For the majority of young men know that nothing worth having is lost in the sharing. They meet in their own circle some modest, home-making girl whom they love so truly that they can tell her exactly what their income is, and then they find out that their own ideas of economy were crude and extravagant compared with the wondrous ways and means which reveal themselves to a loving woman’s comprehension of the subject. The Oranges, Rutherford, and every suburb of New York are full of pretty little homes supported without worry, and with infinite happiness, upon $1,100 a year, and perhaps, indeed, upon less money.
The difficulty with the class of young men whose case Mr. Messinger pleads is one deserving of no sympathy. It is a difficulty evoked by vanity and self-conceit, of which Fashion and Mrs. Grundy are the bugbears. Why should a young man capable of making only $1,100 a year expect to marry a girl whose parents are rich enough to guard her “from every wind of heaven, lest it visit her face too roughly”? “Is it fair treatment of the expected husband,” Mr. Messinger asks, that a girl “should be habituated to live without work and then be handed over to her husband with nothing but her clothing and bric-à-brac?” Yes, it is quite fair treatment. If the husband with his $1,100 a year elects to marry a girl not habituated to work, he does it of his own choice: the father of the girl is probably not at all desirous of his alliance; then why should the father deprive himself of the results of his own labor and economy to undo the folly and vanity of the young man’s selection? As for the girl, if she has deliberately preferred her lover to her father, mother, home, and to all the advantages of wealth, she has the desire of her heart. It may be quite fair that she should have this desire, but it may be very unfair that her father, mother, and perhaps her brothers and sisters, should be robbed to make her desire less self-sacrificing to her. For if the young man with his poverty is acceptable to both the daughter and her parents, the latter may be safely trusted to do all that is right in the circumstances.

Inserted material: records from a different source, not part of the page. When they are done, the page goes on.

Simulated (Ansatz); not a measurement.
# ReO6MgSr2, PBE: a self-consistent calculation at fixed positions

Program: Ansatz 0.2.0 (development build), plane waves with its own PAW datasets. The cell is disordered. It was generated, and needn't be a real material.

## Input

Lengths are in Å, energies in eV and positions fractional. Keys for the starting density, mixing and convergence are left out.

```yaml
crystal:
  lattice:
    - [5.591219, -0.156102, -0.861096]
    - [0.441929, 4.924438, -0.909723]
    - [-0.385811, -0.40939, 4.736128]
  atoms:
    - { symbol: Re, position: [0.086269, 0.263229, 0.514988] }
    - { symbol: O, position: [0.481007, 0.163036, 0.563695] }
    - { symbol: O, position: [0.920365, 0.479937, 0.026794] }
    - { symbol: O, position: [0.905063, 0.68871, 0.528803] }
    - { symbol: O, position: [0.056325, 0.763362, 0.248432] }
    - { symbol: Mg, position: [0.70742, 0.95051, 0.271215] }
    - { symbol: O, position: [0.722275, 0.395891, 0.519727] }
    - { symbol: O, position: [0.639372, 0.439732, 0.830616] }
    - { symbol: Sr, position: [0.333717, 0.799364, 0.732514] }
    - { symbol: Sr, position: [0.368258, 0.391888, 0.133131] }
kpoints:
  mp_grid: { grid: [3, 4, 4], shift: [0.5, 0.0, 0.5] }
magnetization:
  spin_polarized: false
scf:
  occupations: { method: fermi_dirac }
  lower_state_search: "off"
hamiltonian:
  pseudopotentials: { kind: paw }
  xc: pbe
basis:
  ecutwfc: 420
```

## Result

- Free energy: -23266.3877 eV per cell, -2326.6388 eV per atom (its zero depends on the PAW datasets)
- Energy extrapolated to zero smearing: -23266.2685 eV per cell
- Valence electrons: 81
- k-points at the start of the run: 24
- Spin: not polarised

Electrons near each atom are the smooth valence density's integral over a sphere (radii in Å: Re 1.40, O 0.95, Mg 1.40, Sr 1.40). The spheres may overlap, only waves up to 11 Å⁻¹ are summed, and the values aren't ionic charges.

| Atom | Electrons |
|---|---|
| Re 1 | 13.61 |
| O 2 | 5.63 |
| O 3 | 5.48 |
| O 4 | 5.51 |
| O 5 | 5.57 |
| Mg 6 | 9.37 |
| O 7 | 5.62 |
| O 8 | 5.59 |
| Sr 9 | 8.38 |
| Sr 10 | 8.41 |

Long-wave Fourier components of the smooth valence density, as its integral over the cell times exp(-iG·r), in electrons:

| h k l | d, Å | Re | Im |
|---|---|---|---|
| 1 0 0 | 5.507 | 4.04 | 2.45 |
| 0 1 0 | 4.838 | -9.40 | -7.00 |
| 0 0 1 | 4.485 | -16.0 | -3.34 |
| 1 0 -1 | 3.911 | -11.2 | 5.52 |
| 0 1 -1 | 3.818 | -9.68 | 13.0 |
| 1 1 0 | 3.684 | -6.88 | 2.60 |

The most objectionable part of Mr. Messinger’s argument is the servile and mercenary aspect in which it places marriage. “What equality can exist,” he asks, “where one (the man) supplies all the means of subsistence and performs all the labor?” That a husband should provide the means of subsistence is the very Magna Charta of honorable marriage; and nine hundred and ninety-nine men out of a thousand so accept it. It is the precise point on which all true husbands feel the most keenly sensitive. They want no other man—no matter what his relationship or friendship—to support their wives. And under no circumstances does the husband perform all the labor resulting from a marriage. That he may be a true man, a father and a citizen, it is necessary that he have a home; and in the care of the home, in the bringing-forth and the bringing-up of the family, in the constant demands upon her love and sympathy, the wife performs a never-ceasing multitude of duties that tax her heart and her body in every direction,—a labor of love in comparison with which her husband’s daily routine over his “entries” or his “orders” is a trifling drain of vitality. For a wife and mother must keep every faculty and feeling “at attention;” but a clerk over his ledger keeps a dozen faculties on the premises to do the work of one. And in behalf of all true and trusted wives I deny in totality the idea that they go to their husbands with “painful shrinking” for the money necessary to carry on the mutual home, or that there is in any beloved wife’s heart the most fleeting thought of “dependence.” Mr. Messinger does a great and shameful wrong to the majority of husbands and wives by such an assertion.
Indeed, this gentleman’s experience seems to have been an unusually sad one, nine out of ten of his friends having died in early middle age from the undue expenditure of nerve and vital force in their efforts to provide for their families in what they doubtless considered a suitable manner; and he evidently thinks that if their wives had been dowered this result would probably have been averted. It is extremely improbable. The wife’s small income would far more likely have led to a still more extravagant way of living; for the genius of the American is to live for to-day and take care for the morrow when the morrow comes.
In many respects it is the genius of the age. Old forms of thought and action are in a state of transition. No one can tell what to-morrow may bring forth. The social conditions which inspired the fathers of the past to save for their posterity are passing away; and I speak from knowledge when I assert that they were often conditions of domestic misery and wrong, and that growing children suffered much under them. Suppose a father has two daughters and three sons; must he curtail the daughters in the education and pleasures of their youth, must he limit the three boys at home and at college, in order to give a sum of money to some unknown young man who will doubtless vow that his daughter’s heart and person are more than all the world to him? If she be not more than all the world to him, he has no right to marry her; and if she be, what can be added to a gift so precious?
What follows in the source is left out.